For example, if we go by your previous attempts, the variables you think are relevant would have been:
var a = 5; //number of territories total
var b = 2; //number of exposed territories
var c = 3; //number of bordering outside territories
var d = 4; //number of territory links within bonus
... plus the additional variable of ...
var e = 3; //Bonus Value
So, I'll give you the first couple entries in the table (Hainan and Taiwan, since they are easy), each variable separated by a comma (the first row is just the variable names for reference):
a,b,c,d,e,name
4,1,2,5,3,Hainan
5,2,2,8,4,Taiwan
(...add the rest of the rows here...)
Here's the neat thing: You can include as many variables as you want, but you have to provide me data for every variable, for each bonus. The more variables you include, the more information I can give back to you, but the more tedious it will be for you to collect all the data in all the rows of the table.

[Strictly speaking, the 'name' variable is not required, but it might help you to keep the table organized and make it easier for you to double-check your data.]

There is only one problem with that China map, and that is that it has overlapping bonuses, especially those +1 bonuses which are embedded within larger bonuses. I'm not quite sure how to handle those. So, maybe it would be better if we start with a map that doesn't have overlapping bonuses. Pick your favourite one, make a complete table for it, post it here, and I'll get back to you with some results.

What you'll get back will be a kind of 'rough' formula for how to calculate bonuses *similar* to how your chosen map is balanced. It won't be perfect, but it will be pretty good, and give you more insight than your previous attempt with your Javascript code. For example, you'll be able to see which of the variables you recorded were the most important ones for determining the value of the bonus.

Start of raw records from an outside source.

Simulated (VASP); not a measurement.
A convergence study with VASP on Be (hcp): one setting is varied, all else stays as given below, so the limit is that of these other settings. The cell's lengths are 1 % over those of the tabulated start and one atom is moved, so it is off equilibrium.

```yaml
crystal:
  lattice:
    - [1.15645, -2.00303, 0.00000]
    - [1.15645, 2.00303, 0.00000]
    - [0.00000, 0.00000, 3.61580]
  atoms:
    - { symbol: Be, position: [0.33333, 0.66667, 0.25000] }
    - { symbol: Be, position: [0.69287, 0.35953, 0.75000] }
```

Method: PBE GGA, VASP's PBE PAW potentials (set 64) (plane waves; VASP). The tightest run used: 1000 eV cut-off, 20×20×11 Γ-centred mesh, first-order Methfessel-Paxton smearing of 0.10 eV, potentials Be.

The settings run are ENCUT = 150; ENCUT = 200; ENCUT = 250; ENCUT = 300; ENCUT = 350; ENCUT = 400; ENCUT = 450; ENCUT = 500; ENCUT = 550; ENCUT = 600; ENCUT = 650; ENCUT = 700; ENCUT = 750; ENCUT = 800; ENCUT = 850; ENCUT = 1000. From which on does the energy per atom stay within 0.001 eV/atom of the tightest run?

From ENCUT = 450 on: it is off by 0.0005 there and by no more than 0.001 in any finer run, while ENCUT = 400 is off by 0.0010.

One super-nice feature of this technique I'll be using is that it is based on real data from real maps, which will help to figure out what the formula should be, rather than starting from an arbitrary formula and generating possible bonus values which may have no connection to being well-balanced in reality.

Finally, we should probably start small, perhaps with a smallish map, and with only a few variables that you think would be most important/interesting. That way we can get some basic results quickly, and we can expand it to a bigger map or more variables later, once you've got the hang of the whole thing.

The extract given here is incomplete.